Verified answer

The infinite sum is the limit of a sequence of partial sums. So this is easy if you already have the property that sequence A is (a_1, a_2, ...), sequence B is (b_1, b_2, ...) and each sequence approaches a limit as n->infinity, then the sequence (a_1*b_1, a_2*b_2, ..., a_n*b_n, ...) also has a limit:

(lim a_n) (lim b_n) = lim (a_n*b_n)

(read "_n" as "sub n", and let the limits be from n=1 to infinity.)

Since an infinite sum is defined as the limit of a sequence of partial sums,

s_n = Σ_n a_i = a_1 + a_2 + ... + a_n .... (Σ_n is sum from i=1 to n, here)

s = Σ s_n = lim/n->oo s_n .... (Σ is sum from 1 to infinity (oo) and lim/n->oo is limit as n->oo)

Then:

cs = c * lim/n->00 s_n .... mulitply both sides by c

= lim/n->oo cs_n .... apply product of sequences formula from above

But cs_n is c times the finite sum Σ_n a_i, so the distributive law applies and that is equal to:

cs = lim/n->oo Σ_n ca_i

So that limit exists, whenever s=Σa_i converges.

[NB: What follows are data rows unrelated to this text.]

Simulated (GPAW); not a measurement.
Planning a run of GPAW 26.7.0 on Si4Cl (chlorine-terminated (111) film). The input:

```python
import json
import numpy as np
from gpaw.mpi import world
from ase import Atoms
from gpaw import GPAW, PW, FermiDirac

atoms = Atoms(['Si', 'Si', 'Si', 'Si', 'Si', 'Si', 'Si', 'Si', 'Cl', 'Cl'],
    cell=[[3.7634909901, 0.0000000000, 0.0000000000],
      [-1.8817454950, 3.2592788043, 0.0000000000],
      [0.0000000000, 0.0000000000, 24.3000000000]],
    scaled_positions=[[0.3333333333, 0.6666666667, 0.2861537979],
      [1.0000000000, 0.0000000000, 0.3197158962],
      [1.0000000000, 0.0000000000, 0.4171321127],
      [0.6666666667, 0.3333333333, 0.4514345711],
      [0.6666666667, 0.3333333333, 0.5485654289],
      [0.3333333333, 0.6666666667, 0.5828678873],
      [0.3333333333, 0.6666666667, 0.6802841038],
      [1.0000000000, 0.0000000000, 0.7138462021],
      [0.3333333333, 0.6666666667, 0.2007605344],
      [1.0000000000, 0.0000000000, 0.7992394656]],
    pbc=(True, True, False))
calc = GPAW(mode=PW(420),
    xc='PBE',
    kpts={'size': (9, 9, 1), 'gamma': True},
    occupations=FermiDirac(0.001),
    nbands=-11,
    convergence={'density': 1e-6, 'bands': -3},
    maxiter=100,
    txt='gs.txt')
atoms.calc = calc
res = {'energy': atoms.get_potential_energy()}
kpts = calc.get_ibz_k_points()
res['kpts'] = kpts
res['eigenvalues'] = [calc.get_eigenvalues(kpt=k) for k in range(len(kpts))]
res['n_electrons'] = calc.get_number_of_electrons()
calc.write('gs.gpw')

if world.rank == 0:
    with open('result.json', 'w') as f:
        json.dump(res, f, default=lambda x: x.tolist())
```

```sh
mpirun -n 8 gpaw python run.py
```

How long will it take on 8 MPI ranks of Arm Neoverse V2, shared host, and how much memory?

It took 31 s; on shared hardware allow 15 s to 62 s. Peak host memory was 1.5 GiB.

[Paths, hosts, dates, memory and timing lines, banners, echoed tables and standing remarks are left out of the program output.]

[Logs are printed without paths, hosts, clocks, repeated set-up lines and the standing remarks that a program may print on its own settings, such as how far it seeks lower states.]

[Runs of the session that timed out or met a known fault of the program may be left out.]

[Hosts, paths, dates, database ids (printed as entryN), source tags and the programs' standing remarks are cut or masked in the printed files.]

That the "if part", The "only if" part is valid only if c is nonzero. You can't conclude that Σa_i converges just because Σ 0*a_i does. So, presume c is nonzero and let c' = 1/c, a'_i = ca_i. Then if Σ ca_i converges, that means Σa'_i converges, which (from above) means that Σc'a'_i converges, and that just the sum Σa_i, so if Σca_i converges, so does Σa_i.